Posted at 6:50 PM, Oct 14, 2017
and last updated 2017-10-14 19:50:22-04

Tennessee's game against South Carolina, and perhaps Butch Jones's future on Rocky Top, came down to one play Saturday. Jarrett Guarantano's pass sailing through the hands of Brandon Johnson in the checkerboard end zone and incomplete, sealing a 15-9 Gamecocks win. 

Guarantano, a redshirt freshman making his first career start, finished the game 11-18 for 133 yards, 73 of which came on Tennessee's final drive which started at it's own 25-yard line with 1:13 to go. But Guarantano's final three passes into the end zone all fell incomplete as South Carolina held on. 

"Rollout right, I thought I had him. I need to make a better throw," Guarantano said. "It hurts."

It was a frustrating finish that has summed up what this Tennessee offense had been over the past month. Flashes of potential spoiled by mistakes and questionable play-calling. 

Tennessee should've spiked the ball after a Marquez Callaway catch gave them first down at the five-yard line. Instead, they hurried to the line to run a play and cost themselves several seconds they could've used to have at least one more throw to the end zone. The Vols also had the opportunity with the certainty of only one play left with :01 left to put the ball in the hands of John Kelly, their top playmaker, but first year offensive coordinator Larry Scott elected to throw it one more time from the two-yard line instead. 

"We had a run/pass option, so Jarrett could run it," Jones said after the game. "We just have to make a play, but we didn't, so it's very disappointing."

But the offensive woes came long before the final sequence. Tennessee ran for just 120 yards against a stingy South Carolina defense, and managed just six yards total in the second half before the game's final drive. 

Including the final sequence, Tennessee failed to score a touchdown on four trips inside the red zone, settling for three field goals in the first half. 

Allowed to hang around by the Vols inefficiency, the Gamecocks, not exactly an offensive juggernaut themselves, capitalized by wearing the Vols down in the second half. South Carolina scored on it's final three possessions. First with a 12-play, 95-yard touchdown drive to tie the game in the third quarter. And then with a pair of field goal drives in the fourth quarter that proved to be the difference when Guarantano's final pass fell incomplete. 

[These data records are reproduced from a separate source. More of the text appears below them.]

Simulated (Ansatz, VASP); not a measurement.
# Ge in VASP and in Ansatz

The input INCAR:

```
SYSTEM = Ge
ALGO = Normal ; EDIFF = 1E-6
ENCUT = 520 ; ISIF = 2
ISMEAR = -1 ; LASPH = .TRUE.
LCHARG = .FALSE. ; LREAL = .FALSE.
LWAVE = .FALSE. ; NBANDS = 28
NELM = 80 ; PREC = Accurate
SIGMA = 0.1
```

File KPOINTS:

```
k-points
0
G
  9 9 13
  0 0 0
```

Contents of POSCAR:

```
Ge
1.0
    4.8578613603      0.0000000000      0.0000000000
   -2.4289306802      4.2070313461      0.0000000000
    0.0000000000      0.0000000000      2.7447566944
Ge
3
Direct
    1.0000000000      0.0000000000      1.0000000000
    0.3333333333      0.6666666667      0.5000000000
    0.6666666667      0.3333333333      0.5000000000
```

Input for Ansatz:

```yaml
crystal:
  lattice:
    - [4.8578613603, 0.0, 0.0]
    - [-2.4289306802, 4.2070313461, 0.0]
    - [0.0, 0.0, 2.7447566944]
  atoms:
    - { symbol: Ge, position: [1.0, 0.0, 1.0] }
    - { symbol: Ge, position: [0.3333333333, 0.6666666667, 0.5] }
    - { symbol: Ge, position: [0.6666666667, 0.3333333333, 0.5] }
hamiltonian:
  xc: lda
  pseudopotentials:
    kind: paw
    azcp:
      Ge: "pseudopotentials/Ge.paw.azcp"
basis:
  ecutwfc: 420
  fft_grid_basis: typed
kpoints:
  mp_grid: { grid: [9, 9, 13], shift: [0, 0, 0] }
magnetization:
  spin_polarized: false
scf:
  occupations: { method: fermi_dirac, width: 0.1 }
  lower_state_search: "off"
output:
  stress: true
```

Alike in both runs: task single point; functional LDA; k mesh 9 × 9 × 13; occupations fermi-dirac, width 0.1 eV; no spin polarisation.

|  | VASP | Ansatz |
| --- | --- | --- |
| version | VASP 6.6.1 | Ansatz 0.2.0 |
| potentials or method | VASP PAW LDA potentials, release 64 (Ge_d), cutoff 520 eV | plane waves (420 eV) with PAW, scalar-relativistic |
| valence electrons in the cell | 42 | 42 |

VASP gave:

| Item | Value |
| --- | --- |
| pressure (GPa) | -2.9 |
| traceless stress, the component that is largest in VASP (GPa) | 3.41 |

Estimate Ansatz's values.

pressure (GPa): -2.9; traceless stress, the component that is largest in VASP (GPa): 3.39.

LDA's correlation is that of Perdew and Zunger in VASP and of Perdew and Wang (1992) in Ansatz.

Tennessee has now gone 150:25 since it's last touchdown dating back to the UMass game September 23rd. That narrow victory over the 0-6 Minutemen is the only thing preventing the Vols from riding a four-game losing streak into next week's trip to top-ranked Alabama. 

"We want to win games and you have to score points to do that," Tennessee senior offensive lineman Brett Kendrick said. "We have to be better. The offensive line has to do better, quarterback and receivers have to do better. We have to score."

Tennessee's now 0-3 in the SEC and has lost seven of it's last nine games in the conference. Those numbers only fuel the speculation that the embattled Jones could be handed a pink slip as soon as Sunday, midway through his fifth season at UT. 

The thousands of empty seats at Neyland Stadium Saturday showed that belief in the direction of the program has waned to a point of concern that has to grab the attention of athletic director John Currie and administrators at Tennessee. Nothing they saw on the field Saturday will make them feel better about things. 

Lose next week at Alabama and the Vols will sink to 3-4 ahead of a trip to Kentucky. Lose that one and they might return to a half-empty Neyland Stadium to face Southern Miss November 4th. That should prompt action at a proud football school that's fed up it hasn't won even a SEC East division title since 2007. 

So how long do Currie and UT wait to part ways with Jones while the program loses all momentum? That's still anyone's guess. 

But after another loss Saturday it seems more and more like the question is when, and not if, a move will be made.